Task 02: Apply best practices for efficient querying
Introduction
The Sentinel Data Lake scans large parquet files during query execution. Inefficient KQL can greatly increase scan time, cost, and the likelihood of hitting row or result limits.
This task introduces core optimization practices that help improve performance, reduce compute overhead, and streamline downstream analysis.
Description
You will run several queries demonstrating how to restrict the time range, apply selective filters early, project only required columns, discover schema, and use summaries or KQL Jobs for long-range analytics.
Success criteria
- A tight time filter is applied to reduce scanned data.
- High-value filters are applied early.
- Only required fields are projected.
getschemais used for table exploration.- Summaries/KQL Jobs are understood as a pattern for large datasets.
Key steps:
-
Restrict the time range.
Expand here for detailed steps
Large, unbounded time windows force the Lake to scan excessive parquet files. A narrow time filter drastically improves performance.
- In the Defender portal, go to Microsoft Sentinel > Data Lake Exploration > KQL Queries.
-
Run the following query:
SecurityIncident | where TimeGenerated > ago(7d)Benefits:
- Reduces data scanned
- Accelerates execution
- Prevents hitting row or result-size limits
-
Filter early on high-value fields.
Expand here for detailed steps
Apply the most selective filters at the top of your query. This reduces the rowset before projecting or summarizing.
-
Run the following query:
SecurityIncident | where TimeGenerated > ago(7d) | where ProviderName == "Microsoft XDR" | where Severity in ("High", "Medium", "Informational")
Benefits:
- Removes irrelevant rows immediately
- Minimizes downstream processing
- Faster & more efficient scanning
-
-
Project only required columns.
Expand here for detailed steps
By default, KQL returns all columns. Explicit projection reduces payload size and makes dashboards clearer.
-
Run:
SecurityIncident | where TimeGenerated > ago(7d) | where Severity in ("High", "Medium", "Informational") | project TimeGenerated, IncidentName, Severity, Owner, Status
Benefits:
- Reduces data volume
- Improves readability
- Shortens query execution time
-
-
Use schema discovery before querying.
Expand here for detailed steps
When you are unsure about fields or when tables evolve, use
getschemato explore the structure.-
Run:
SecurityIncident | getschema
Benefits:
- Confirms field names and types
- Prevents errors from missing or renamed columns
- Useful when working with Lake tables that change over time
-
-
For large data ranges, use summaries + KQL Jobs.

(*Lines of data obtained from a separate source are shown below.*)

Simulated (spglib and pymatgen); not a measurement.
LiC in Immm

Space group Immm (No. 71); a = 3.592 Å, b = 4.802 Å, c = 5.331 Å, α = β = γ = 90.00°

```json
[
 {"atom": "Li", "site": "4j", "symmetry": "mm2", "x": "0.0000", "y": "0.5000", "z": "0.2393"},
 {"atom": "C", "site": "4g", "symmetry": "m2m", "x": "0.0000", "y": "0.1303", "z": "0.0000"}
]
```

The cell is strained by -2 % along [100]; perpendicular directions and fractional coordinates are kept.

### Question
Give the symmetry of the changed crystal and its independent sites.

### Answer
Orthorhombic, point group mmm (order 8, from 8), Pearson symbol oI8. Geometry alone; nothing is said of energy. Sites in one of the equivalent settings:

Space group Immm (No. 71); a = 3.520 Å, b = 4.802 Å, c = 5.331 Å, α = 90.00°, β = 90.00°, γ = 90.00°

Expand here for detailed steps
Directly querying large historical datasets in the Lake (e.g., months or years of parquet files) is inefficient. A better pattern is to generate curated rollups and persist them using KQL Jobs.
Use this pattern for long-range analysis:
- Query large data volumes in the Lake
- Generate daily or hourly rollups
- Save results into an Analytics-tier table using a KQL Job
- Query the smaller “gold table” instead of rescanning raw telemetry
This pattern is used extensively in Exercise 7, where you build both one-off and scheduled KQL Jobs.
-
Run the optimized end-to-end example.
Expand here for detailed steps
This query demonstrates all optimization techniques together.
SecurityIncident | where TimeGenerated > ago(7d) | where ProviderName == "Microsoft XDR" | where Severity in ("High", "Medium","Informational") | project TimeGenerated, IncidentName, Severity, Owner, Status | summarize TotalIncidents = count() by bin(TimeGenerated, 1d), Severity | order by TimeGenerated desc
This reflects the best practices:
- Tight time range
- Early filtering
- Column projection
- Aggregation